The Service Provider may have the Services carried out by its own staff or may outsource the Services to an Affiliate or an external service provider, provided that in case of outsourcing to an external service provider (i) the Service Provider has selected the external service provider with reasonable care, (ii) the Service Provider shall provide the Receiving Party with prior written notice of each proposed external service provider and afford the Receiving Party the opportunity to object to each such proposed external service provider (such objection not to be unreasonably opposed) within a reasonable period of time upon receipt of the aforementioned written notice and (iii) the Service Provider shall remain fully responsible for the performance of the Services in accordance with the Agreement.
To the extent that the Service Provider uses its Affiliate or authorized external service providers, as permitted pursuant to the preceding paragraph, to provide the Services to the Receiving Party, the Service Provider shall cause such Affiliate and authorized external service providers to comply with the terms and conditions of this Agreement, as if the Affiliate or external service provider were a party to this Agreement.

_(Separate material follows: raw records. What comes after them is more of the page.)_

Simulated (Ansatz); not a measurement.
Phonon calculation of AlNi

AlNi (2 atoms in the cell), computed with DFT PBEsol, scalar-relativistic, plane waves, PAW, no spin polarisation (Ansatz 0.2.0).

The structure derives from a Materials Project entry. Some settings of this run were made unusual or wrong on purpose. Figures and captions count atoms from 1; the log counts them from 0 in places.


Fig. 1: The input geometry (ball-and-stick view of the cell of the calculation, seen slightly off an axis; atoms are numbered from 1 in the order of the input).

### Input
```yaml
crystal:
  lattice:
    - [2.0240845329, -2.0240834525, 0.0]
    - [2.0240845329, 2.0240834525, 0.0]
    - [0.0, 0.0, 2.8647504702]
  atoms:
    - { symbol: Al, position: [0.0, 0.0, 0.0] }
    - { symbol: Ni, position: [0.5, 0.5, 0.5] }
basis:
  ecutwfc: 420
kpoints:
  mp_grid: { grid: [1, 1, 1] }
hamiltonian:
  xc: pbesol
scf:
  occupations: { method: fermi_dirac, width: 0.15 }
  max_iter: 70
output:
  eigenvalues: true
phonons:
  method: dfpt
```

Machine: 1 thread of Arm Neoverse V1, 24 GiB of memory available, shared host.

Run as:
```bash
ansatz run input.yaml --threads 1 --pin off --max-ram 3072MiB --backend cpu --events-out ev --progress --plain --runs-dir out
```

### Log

Section 8.8 Changes to Services.
In the event a Receiving Party requires changes to be made to the Services, it shall send a change request to the Service Provider. The change request must be submitted in writing and contain sufficient information so that the Service Provider is able to adequately assess the request. The Parties shall discuss in good faith if and under what conditions, including the appropriate fees and starting date, the requested (changed) Service can be carried out. If the Parties agree in writing upon a proposed change request, the relevant Annex hereto shall be amended to include the terms and conditions of such agreed upon change.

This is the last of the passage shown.